Actualités of Thursday, 1 January 2015

Source: The Eden Newspaper

Govt has abandoned us - Bakassi Returnees

Persons displaced as a result of the ceding of the disputed oil-rich Bakassi Peninsula by Nigeria to Cameroon have expressed indignation that they have been abandoned to their fate by government.

The returnees were speaking during a rescue mission to their Akpabuyo make-shift settlement in Calabar, Cross River State by the office of the United Nations High Commission for Refugees (UNHCR) in Abuja on December 12, 2014.

Speaking on behalf of the over 2,940 embittered Bakassi displaced persons, their Camp Leader, Etim Okon Ene, told the UN Refugee Agency, which was in Calabar to donate assorted relief items to improve their difficult living conditions, that since they were forcefully evicted from the Peninsula and rendered homeless by Cameroonian gendarmes in June, 2008, the government dumped them at the temporary settlement at Government Primary School Ikang, Akpabuyo Local Government Area, and forgot about them shortly after giving them material support for a period of time.

According to Mr Okon, since the attack and killing of their youths and eventual eviction from their Bakassi ancestral land by armed gendarmes and their mass return to the present abode, their major outcry has always been for the government to relocate them to where they could at least be comfortable, but government has remained insensitive to their plight.

“We need a permanent settlement of our own where we can carry out libation to our ancestors, which we cannot do in a strange land. We need a place similar to our Bakassi ancestry where we can continue to practice finishing and other activities which were our major sources of existence,” Okon said remorsefully and added that they felt alienated and caught between and betwixt because now they were neither Nigerians nor Cameroonians.

“Our leaders in the country have failed us by selling our heritage to Cameroon for peanuts. They failed to enforce the wordings of our national pledge and anthem which say ‘to defend our fatherland,’ no matter the situation at hand,” Okon added.

He expressed regret that the government showed no interest in listening to their plight, let alone resolving their long-standing problems, which include lack of support and assistance such as adequate shelter, domestic items and access to education as well as healthcare services, just to name a few.

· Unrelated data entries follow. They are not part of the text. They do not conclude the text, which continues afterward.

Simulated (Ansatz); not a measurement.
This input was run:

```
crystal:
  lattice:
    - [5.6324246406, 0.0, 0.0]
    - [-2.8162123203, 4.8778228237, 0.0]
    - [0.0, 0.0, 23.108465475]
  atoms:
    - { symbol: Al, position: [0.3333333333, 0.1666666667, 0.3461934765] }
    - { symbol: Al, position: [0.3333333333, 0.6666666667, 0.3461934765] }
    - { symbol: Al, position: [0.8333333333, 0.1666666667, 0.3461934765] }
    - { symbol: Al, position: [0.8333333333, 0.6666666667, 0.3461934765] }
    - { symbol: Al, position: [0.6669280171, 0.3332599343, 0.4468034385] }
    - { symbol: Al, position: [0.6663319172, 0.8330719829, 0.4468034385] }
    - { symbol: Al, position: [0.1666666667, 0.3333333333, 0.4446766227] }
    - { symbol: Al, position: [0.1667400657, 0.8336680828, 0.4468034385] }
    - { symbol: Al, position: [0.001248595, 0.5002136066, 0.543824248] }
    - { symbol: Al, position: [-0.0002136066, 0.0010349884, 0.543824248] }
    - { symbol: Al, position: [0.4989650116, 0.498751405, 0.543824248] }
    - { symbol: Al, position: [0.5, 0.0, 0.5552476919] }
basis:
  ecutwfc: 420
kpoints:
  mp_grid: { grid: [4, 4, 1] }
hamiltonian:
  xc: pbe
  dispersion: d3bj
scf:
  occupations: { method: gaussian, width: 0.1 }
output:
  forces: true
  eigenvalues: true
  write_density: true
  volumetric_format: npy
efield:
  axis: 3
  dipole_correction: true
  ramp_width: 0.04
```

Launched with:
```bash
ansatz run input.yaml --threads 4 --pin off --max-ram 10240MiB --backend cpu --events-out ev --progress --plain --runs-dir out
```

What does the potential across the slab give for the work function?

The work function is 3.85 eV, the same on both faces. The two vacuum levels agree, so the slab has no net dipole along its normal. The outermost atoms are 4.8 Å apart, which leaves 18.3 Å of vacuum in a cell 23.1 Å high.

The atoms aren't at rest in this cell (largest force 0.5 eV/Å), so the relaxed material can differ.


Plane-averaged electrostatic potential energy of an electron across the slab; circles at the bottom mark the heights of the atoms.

The frustration of the several hundred thousand returnees was further captured in a pathetic poem presented by 10-year-old Abigail Etim Okon, titled “Adieu Blissful Bright.” The young poet describes Bakassi as their root and land of their birth and breath ransacked by an August visitor of doom. The poet blames their current predicament on the Greentree Agreement.

However, Special Adviser in the Cross River State Governor’s office, Roy Ndoma Egba, said the state and federal governments were still concerned about the plight of the displaced and had plans to ameliorate their living conditions.

He called on the UN to take their intervention beyond punctual material assistance to providing lasting solution to the problem. According to him, the ceding of the Bakassi Peninsula to Cameroon has still not been ratified by the National Assembly, which meant that Bakassi did not even exist.

UNHCR Representative to Nigeria and ECOWAS, Angele Dikongue-Atangana, who presented the relief items to the returnees, said the UN Refugee Agency was highly concerned about their plight. She promised that the agency and its partners, as well as the competent authorities would ensure that the legal status of the victims was ascertained. According to her, this was not the first time that UNHCR was assisting the Bakassi displaced persons, and would continue to work closely with the Cross River State government in order to resolve the problem, which UNHCR was considering with utmost seriousness, once and for all.

The relief items delivered by UNHCR to the suffering community included 740 mattresses,2400kgs of clothes, 40 generators, 40 hairdressing machines, 20 barbing machines, 90 Indian hoes, 90 machetes, 900 Naftak sprayers, and 900 bottles of herbicides to enable these families restart their lives and re-establish their traditional fishing and farming lifestyle.UNHCR delivered the assistance together with the Office of the Governor and its affiliate state emergency management agency (SEMA) for the Cross Rivers State.

Last year the agency delivered similar assistance to the Bakassi population through an international NGO, RHEMA CARE.

Trying to justify the brutality and forceful eviction of the Bakassi residents from the oil-rich peninsula, Cameroon’s Consul to Cross River State, Michel Auguste Atangana, said shortly after the International Court of Justice ceded the peninsula to Cameroon, the Cameroon government set up a committee to resolve development issues in Bakassi. But most of the residents were impatient and demonstrated against the new administration. Mr Atangana said this prompted the Cameroon security forces to intervene in order to restore peace and order.

It could be recalled that the Bakassi residents became landless and their predicaments began following the Greentree Agreement, which was supposedly the formal treaty that resolved the Cameroon-Nigeria border dispute over the oil and natural gas rich Bakassi peninsula. The dispute had roots as far back as 1913, with bloody armed clashes in 1981, 1994, and 1996 between both countries. The dispute was referred to the International Court of Justice and on 10 October 2002 the ICJ ruled in favour of Cameroon.

On 12 June 2006, Nigerian President Olusegun Obasanjo and Cameroonian President Paul Biya, signed the Greentree Agreement concerning the withdrawal of troops and transfer of authority in the Peninsula. The accord set the withdrawal of Nigerian troops for 60 days but allowed for a possible 30-day extension while Nigeria was allowed to keep its civil administration and police in Bakassi for another two years.

A follow-up committee, composed of representatives from Cameroon, Nigeria, the UN, Germany, the USA, France and the UK, was created to monitor the implementation of the agreement.

However, Nigeria had a 10-year period of grace to appeal the ICJ ruling but the federal government was reluctant to do so, until the date expired. Today, its citizens are suffering beyond imagination and feel abandoned by their own leaders.